However, this is sufficient to cause a notable slowdown, which would be even more pronounced if we did not use Anderson, since we also would need to drastically reduce the damping (try it!).
Having computed the eigenvalues of the dielectric matrix we can now also look at the eigenmodes, which are responsible for the bad convergence behaviour. The largest eigenmode for example:
using Statistics
using Plots
mode_xy = mean(real.(X_Simple[1]), dims=3)[:, :, 1, 1] # Average along z axis
heatmap(mode_xy', c=:RdBu_11, aspect_ratio=1, grid=false,
legend=false, clim=(-0.006, 0.006))
This mode can be physically interpreted as the reason why this SCF converges slowly. For example in this case it displays a displacement of electron density from the centre to the extremal parts of the unit cell. This phenomenon is called charge-sloshing.
We repeat the exercise for the Kerker-preconditioned dielectric operator:
λ_Kerker, X_Kerker = eigsolve(Pinv_Kerker ∘ epsilon,
randn(size(scfres_Al.ρ)), 3, :LM;
tol=1e-3, eager=true, verbosity=2)
mode_xy = mean(real.(X_Kerker[1]), dims=3)[:, :, 1, 1] # Average along z axis
heatmap(mode_xy', c=:RdBu_11, aspect_ratio=1, grid=false,
legend=false, clim=(-0.006, 0.006))
Clearly the charge-sloshing mode is no longer dominating.
The largest eigenvalue is now
maximum(real.(λ_Kerker))4.7235878926196655Since the smallest eigenvalue in this case remains of similar size (it is now around 0.8), this implies that the conditioning improves noticeably when KerkerMixing is used.
Note: Since LdosMixing requires solving a linear system at each application of $P^{-1}$, determining the eigenvalues of $P^{-1} \varepsilon^\dagger$ is slightly more expensive and thus not shown. The results are similar to KerkerMixing, however.

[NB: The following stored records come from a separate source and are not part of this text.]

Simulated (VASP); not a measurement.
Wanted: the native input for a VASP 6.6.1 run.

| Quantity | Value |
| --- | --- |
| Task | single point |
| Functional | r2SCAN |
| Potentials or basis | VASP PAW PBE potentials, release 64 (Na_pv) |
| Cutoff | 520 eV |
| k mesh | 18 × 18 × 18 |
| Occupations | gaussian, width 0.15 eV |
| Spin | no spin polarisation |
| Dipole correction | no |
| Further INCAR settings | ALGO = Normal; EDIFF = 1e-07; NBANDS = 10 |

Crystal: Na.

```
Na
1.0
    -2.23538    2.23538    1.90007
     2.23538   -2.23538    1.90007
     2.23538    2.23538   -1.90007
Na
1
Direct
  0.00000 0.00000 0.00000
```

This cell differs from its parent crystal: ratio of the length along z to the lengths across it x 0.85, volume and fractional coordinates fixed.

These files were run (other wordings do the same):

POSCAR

We could repeat the exercise for an insulating system (e.g. a Helium chain). In this case you would notice that the condition number without mixing is actually smaller than the condition number with Kerker mixing. In other words employing Kerker mixing makes the convergence worse. A closer investigation of the eigenvalues shows that Kerker mixing reduces the smallest eigenvalue of the dielectric operator this time, while keeping the largest value unchanged. Overall the conditioning thus workens.
Takeaways:
- For metals the conditioning of the dielectric matrix increases steeply with system size.
- The Kerker preconditioner tames this and makes SCFs on large metallic systems feasible by keeping the condition number of order 1.
- For insulating systems the best approach is to not use any mixing.
- The ideal mixing strongly depends on the dielectric properties of system which is studied (metal versus insulator versus semiconductor).